Finance Controller CA. CS. CFA. CIFRS.
9017 Points
Posted on 11 August 2009
Example:- An entity enters into a lease agreement on Jul1, 07, that lasts for 7 years. The asset’s economic life is 7.5 years. The F.V of the asset is 5 MINR, and lease payments is Rs.4.5 laces are payable every six months commencing Jan 1, 08.
The P.V of the MLP is 4.6 MINR. The lease payments were originally due to commence on Jul 1, 07, but the lessor has agreed to postpone the first payment until Jan 1, 08. The asset was received by the entity on Jul 1, 07.

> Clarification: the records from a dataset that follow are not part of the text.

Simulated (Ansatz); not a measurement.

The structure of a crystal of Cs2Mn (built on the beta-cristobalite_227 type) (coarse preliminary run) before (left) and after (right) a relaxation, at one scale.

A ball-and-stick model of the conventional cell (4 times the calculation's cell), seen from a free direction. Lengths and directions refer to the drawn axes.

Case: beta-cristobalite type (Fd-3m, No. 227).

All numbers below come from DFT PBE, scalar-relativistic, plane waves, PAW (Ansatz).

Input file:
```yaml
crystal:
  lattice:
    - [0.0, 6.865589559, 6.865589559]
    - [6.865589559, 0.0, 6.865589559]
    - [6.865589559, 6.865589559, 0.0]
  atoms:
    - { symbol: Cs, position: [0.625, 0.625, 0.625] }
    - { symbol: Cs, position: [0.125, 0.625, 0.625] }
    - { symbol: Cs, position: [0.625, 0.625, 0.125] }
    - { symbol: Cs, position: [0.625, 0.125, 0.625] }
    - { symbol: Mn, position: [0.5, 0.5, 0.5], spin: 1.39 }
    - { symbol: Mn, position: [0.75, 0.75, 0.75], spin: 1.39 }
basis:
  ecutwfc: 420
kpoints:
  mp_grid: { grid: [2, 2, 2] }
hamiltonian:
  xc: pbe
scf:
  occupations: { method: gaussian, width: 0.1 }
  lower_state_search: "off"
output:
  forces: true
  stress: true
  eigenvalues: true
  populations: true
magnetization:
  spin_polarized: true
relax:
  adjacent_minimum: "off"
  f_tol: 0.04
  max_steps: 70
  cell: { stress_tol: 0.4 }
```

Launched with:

Describe how the lease agreement should be treated for the year ended Jan 31,2008.
The lease liability should be recognized when the asset is received by the entity and the lease agreement commences, which is Jul 1, 07. The lease is a finance lease because it is for substantially all the asset’s economic life and the PV of the minimum lease payments is substantially all (92%) of the fair value of the asset.
During the 6-month period before the commencement of the lease payments, interest will be accrued on the lease liability using the interest rate implicit in the lease. In the period to Jan 31,08, seven months of interest will be accrued. The cash payment on Jan 1, 08, will be apportioned as to the repayment of the lease liability and payment of accrued interest. The asset will be depreciated over the lease term (7 years) in accordance with the depreciation policy for “owned” assets.